Dog Star Man Part IV

Explanation of Dog Star Man and The Art Of Vision by Brakhage
Excerpts taken from a text file by Pip Chodorov with quotes from Film Is by Dwoskin pp. 150-151

What one sees in Dog Star Man and in the follow up The Art Of Vision is the river, a panorama of moons, suns, trees, man, dog, sex; of cosmos and of micro-organism; a moving accumulation of image into abstraction and abstraction into image, a panorama representing four and one-half hours of intense visual experience.

The Art Of Vision, which is made up of Dog Star Man , has a rather elaborate structure of relationships, and it is these interrelationships that make up the content of the film. The basic action is Brakhage himself portraying a woodsman with an axe, climbing a mountain with a tree, followed by his dog. He plants the tree, then tears it down and chops it up. But the things that are filmed mean far more to Brakhage. He has said, "I saw the whole forest in relation to the history of architecture, particularly religious architecture, at least in the western world. Sensing structure, architecture, history of the world emerging, I began seeing prismatic happenings through snow falling, etc., and in relation to stained glass windows, for one example." Another example of symbolism is the white tree, of which Brakhage said: "There are other kinds of white trees (there can be a silver tree) but if it's a white tree, then in the mind it's a dead tree." During the film, Brakhage journeys up the mountain, this is another gesture of symbolism, perhaps of conquest or exploration. His battle with the dog possible represents man coping with beast. The man is Brakhage himself-- he is his own alter ego. This symbolic complexity, of which Brakhage has a reason for every fragment, is combined with an attempt to illustrate the dream process. Apart from the natural abstraction of hand painting, everything else in the film is "hyperconscious." In essence, "The Art of Vision" is composed of the sum total of Brakhage's own accumulated experience from what he sees and how he lives, to what he has read.

Dog Star Man , in its final form, is the story of a mountain-climbing woodcutter and his journey through the four seasons. Dog Star Man , from which The Art Of Vision originated runs for seventy minutes complete. It consists of a "prelude" and four other parts, the "Prelude" being made first. Brakhage states, "I realized that whatever happened in this prelude would determine what was to come; and in that sense I wanted it to be as real from the very beginning as life happening." All the filmed material in "Prelude" is the same as that for Dog Star Man and The Art Of Vision. What is different is the way these elements are combined, accumulated, overlaid, and juxtaposed in an expanding and abundant visual relationship, leading to visual abstraction.

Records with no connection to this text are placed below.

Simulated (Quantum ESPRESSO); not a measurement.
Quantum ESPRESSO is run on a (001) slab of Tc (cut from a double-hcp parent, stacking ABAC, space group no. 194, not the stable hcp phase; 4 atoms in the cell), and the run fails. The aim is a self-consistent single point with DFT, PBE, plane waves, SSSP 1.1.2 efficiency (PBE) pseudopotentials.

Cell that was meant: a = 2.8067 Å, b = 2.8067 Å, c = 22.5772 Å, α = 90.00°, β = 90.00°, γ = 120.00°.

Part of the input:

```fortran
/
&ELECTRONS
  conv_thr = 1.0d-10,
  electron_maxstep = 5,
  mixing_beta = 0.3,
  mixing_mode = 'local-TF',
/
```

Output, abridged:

P. Adams Sitney breaks "Prelude" down into four visual themes: (1) the four elements-- air, earth, fire, and water; (2) the cosmos represented by the stock footage of the sun, moon and stars; (3) Brakhage (man), his wife, flesh, dog, cat, house (everyday life); (4) artificial yet pure filmatic devices (representing the "closed-eye vision"), such as painting and scratching on film, distorted images, double exposure, and clear film. Clear film is visual silence.

The Art Of Vision and Dog Star Man are first and foremost the art of vision-- independent of the background, because it represents what the eye beholds first, not what the mind conceives as possible.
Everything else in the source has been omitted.